Exchange of Information
Collaborative divorce depends on an exchange of information and mutual desire to come to an agreement. During the conferences, you and your attorneys will exchange relevant information. This could include financial or other personal documents.
What Happens If We Reach an Agreement?
If you and your spouse reach an agreement during the conferences, great! Your attorneys will prepare a written agreement detailing everything you agreed upon, and both parties will sign it in front of a notary. This agreement is legally binding for you and your spouse.
Unfortunately, sometimes spouses cannot reach an agreement. In that case, you will go to court. The discussions you had during the conferences are considered privileged and confidential, not to be shared in court. You must also hire a new attorney to represent you in court.
Benefits of Collaborative Divorce
Collaborative divorce has many benefits. You and your spouse can reach an amicable resolution to your divorce. You can reduce animosity and reach an agreement through mutual consent. It can also help you continue to co-parent effectively when separated. Moreover, the cost and time savings of collaborative divorce could be significant compared to going to court. If you are interested in collaborative divorce, speak to a lawyer trained in collaborative law today.

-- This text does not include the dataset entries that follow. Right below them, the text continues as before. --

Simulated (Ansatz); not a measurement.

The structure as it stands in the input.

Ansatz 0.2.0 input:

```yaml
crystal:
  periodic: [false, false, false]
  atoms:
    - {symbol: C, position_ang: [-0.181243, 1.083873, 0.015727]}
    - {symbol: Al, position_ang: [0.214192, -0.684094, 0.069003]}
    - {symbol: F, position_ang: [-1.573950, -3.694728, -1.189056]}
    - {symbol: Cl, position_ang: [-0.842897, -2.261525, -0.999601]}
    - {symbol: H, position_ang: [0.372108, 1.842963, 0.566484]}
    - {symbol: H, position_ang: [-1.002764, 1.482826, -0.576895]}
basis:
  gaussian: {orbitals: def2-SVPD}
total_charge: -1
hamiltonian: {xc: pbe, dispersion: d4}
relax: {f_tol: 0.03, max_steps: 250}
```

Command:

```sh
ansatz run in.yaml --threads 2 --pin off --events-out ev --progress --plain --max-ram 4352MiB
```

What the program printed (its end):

Let New Direction Family Law Assist You
If you want to know more about collaborative divorce, the team at New Direction Family Law is available today to answer your questions. With decades of combined legal experience, our attorneys are knowledgeable, effective, and compassionate professionals. We will help you understand your legal rights and work hard toward your best outcome. We proudly serve clients in Wake, Johnston, Durham, and surrounding counties. Contact New Direction Family Law at (919) 646-6561 to schedule a consultation, or visit us at our website.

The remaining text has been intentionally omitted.